How do these additional cases fit into this Theorem about the optimal substructure of a longest common subsequence?

Question

Theorem 15.1 (Optimal Substructure of an LCS)

Theorem Let the $X=(x_1,x_2,\dots,x_m)$ and $Y=(y_1,y_2,\dots,y_n)$ be sequences, and let $Z =(z_1,z_2,\dots,z_k)$ be any LCS.

1. If $x_m = y_n$, then $z_k = x_m = y_n$ and $Z_{k-1}$ is an LCS of $X_{m-1}$ and $Y_{n-1}$.

2. If $x_m \neq y_n$, then $z_k \neq x_m$ implies that Z is an LCS of $X_{m-1}$ and Y.

3. If $x_m \neq y_n$, then $z_k \neq y_n$ implies that Z is an LCS of X and $Y_{n-1}$.

format copied from related post

The above cases are intuitive and easily provable.

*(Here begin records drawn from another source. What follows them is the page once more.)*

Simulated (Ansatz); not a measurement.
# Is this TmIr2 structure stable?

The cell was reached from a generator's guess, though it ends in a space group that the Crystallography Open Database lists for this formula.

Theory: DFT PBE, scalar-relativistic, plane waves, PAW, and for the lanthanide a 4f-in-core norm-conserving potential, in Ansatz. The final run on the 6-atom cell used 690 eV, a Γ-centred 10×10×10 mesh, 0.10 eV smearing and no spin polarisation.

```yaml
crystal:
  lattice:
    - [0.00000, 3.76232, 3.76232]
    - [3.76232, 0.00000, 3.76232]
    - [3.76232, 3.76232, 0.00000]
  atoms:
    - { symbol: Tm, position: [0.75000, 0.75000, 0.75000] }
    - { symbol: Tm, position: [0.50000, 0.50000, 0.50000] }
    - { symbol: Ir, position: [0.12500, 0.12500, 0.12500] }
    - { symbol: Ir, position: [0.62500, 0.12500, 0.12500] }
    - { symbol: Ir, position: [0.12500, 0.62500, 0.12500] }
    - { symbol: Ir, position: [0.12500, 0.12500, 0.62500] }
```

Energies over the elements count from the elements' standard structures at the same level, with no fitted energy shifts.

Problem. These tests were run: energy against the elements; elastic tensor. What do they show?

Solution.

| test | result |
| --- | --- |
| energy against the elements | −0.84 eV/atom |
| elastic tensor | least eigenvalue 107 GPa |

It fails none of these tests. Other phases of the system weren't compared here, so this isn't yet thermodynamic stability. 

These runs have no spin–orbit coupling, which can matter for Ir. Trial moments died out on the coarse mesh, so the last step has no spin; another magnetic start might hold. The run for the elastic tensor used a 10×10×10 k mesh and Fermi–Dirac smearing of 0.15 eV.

I do not understand additional cases not explicitly mentioned in the theorem:

What happens here:

$x_m \neq y_n$ and $z_k \neq x_m \neq y_n$

The above statement combines cases 2 and 3. Does that mean Z is an LCS of both LCS of $X_{m-1}$ and Y AND X and $Y_{n-1}$? That doesn't make sense to me.

Answer 1

If $x_m = y_n$ then any longest common sequence must end with $x_m = y_n$. This is what the first item covers.

If $x_m \neq y_n$, then there are three types of longest common sequences:

• Longest common sequences ending in $x_m$.
• Longest common sequences ending in $y_n$.
• Longest common sequences ending in neither.

These are all the cases. There is no other case.